Will it make a difference when you won’t need to cable devices together? What will it be like when all your data is reachable from any of your devices without even thinking about where it is stored?
Will the term ‘storage’ seem as antiquated as horseless carriage when the cloud becomes a robust reality?
Mobile devices are classed by some as devices you can comfortably use with one hand, so they are different from tablets.
What is the best use for such a small-screen device? Even with Moore’s Law and always-on, high speed internet, the device will be constrained by its size. Is it a good input device for when on the go – requiring great synchronizing systems for other devices? Is it a good device for personal communication? Maybe it’s the ultimate Agent device? Or is it better “dumb”?
The Future is Tiny
During the 1990’s there was a lot of talk of nanotechnology and this seems to have died down as of late but the research and development has not. Make no mistake about it, while ever faster chips an networks will continue to bring dramatic change, the next revolution will be in the hardware you interact with. It will almost like software systems enter the real world. Shirts which know if you are about to have a cold. Hats which change transparency depending on the light. Mobile devices which are completely covered in screens, tactile feedback and camera and other sensors. Keyboards will extrude from flat surface when needed. The opportunities will be near-limitless with only our prejudice holding us back.
Computers will be analyzing your mood based on your facial expression (already there are settings on cameras which only take a picture when the subject is smiling). How far will this go? How far should it go?
Where you are is already coming into the computer system’s context through technologies like the SRI originated, Apple released Siri who knows where you are when you ask for the nearest Starbucks, though how it’s possible not to know the nearest Starbucks is beyond me…
I predict that the iOS of the iPhone, iPod and iPad will become the most commonly used operating system within 5 years of this book being published (early 2012), primarily when run on the iPad family and it’s descendants. The iPad will expand to include innovative docking systems, with keyboard and charging for when this is desirable, but also very much be used on its own.
The interaction afforded by multi-touch devices, such as the iPad, presents a new challenge for liquid interaction. Where in many cases the intelligent placement of buttons, use of keyboard commands and so on was what it was all about on the desktop metaphor of the Mac, Windows and Linux, the users options are much simpler – and therefore perhaps harder to design – with the “direct” interaction they give the user.

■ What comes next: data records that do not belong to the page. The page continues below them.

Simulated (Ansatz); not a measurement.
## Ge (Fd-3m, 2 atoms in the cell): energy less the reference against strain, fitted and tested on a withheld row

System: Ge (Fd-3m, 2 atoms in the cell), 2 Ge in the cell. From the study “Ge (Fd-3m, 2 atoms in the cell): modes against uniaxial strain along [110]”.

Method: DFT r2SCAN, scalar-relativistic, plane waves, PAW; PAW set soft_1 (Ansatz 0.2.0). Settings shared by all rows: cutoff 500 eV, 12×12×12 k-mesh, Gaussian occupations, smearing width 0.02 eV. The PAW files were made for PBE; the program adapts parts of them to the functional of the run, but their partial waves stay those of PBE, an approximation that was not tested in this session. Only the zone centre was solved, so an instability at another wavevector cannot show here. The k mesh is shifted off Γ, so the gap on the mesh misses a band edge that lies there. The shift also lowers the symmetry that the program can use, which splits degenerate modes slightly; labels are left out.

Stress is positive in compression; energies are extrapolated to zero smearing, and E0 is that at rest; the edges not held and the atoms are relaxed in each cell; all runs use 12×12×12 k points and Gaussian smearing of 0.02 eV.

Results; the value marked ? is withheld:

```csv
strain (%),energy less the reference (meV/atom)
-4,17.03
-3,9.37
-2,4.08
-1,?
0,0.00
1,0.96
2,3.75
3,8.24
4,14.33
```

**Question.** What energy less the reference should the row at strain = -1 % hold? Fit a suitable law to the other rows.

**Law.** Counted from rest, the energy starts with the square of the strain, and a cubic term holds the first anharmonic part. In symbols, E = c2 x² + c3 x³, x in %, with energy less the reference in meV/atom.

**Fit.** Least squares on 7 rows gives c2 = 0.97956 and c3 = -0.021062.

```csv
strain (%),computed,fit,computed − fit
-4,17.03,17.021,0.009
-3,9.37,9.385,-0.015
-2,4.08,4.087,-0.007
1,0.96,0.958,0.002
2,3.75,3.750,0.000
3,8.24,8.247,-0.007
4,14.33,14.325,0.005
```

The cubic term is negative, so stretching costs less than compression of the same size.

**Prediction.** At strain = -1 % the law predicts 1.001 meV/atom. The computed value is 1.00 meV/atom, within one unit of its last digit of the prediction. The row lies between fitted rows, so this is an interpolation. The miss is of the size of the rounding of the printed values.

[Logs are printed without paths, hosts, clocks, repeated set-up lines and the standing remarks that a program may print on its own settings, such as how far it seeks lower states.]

I started the LiVE Globe www.live-globe.info project to have a better understanding of developing for multi-touch environment for the writing of this book and it should be available in the iOS App Store early February 2012. I look forward to hearing comments from you.
Multi touch interfaces confer a whole new level of immediacy and intimacy with the information, but also makes the application of sophisticated interactions more difficult to design for: people want to interact “directly” with the data, not by clicking on buttons.
There is a big plus with the new multi-touch interactions for tablet computers: It feels natural and immediate. A big plus point for keyboard and cursor based interaction is that you have many more controls at your disposal – you can right click, command click, and so on.
My MSc HCI thesis advisor, Harold Thimbleby’s son, Will Thimbleby, devised a calculator which works by the user hand-writing numbers and symbols, which the system then immediately interprets and makes active – 2+2 immediately receives a “4” when the user writes “=”. It really feels like magic.
An old tablet interaction (though not multi-touch) worth considering bringing back is the Apple Newton’s way of copying: Drag something to the side of the screen and it’ll stay there, until you drag it back. If you haven’t had a chance to play with the original Newton I strongly suggest you track one down and play for a while. Massively less powerful than even the original iPad, but with some very powerful interaction ideas for copying, as discussed, as well as “agent” like behavior for interpreting selected text and more.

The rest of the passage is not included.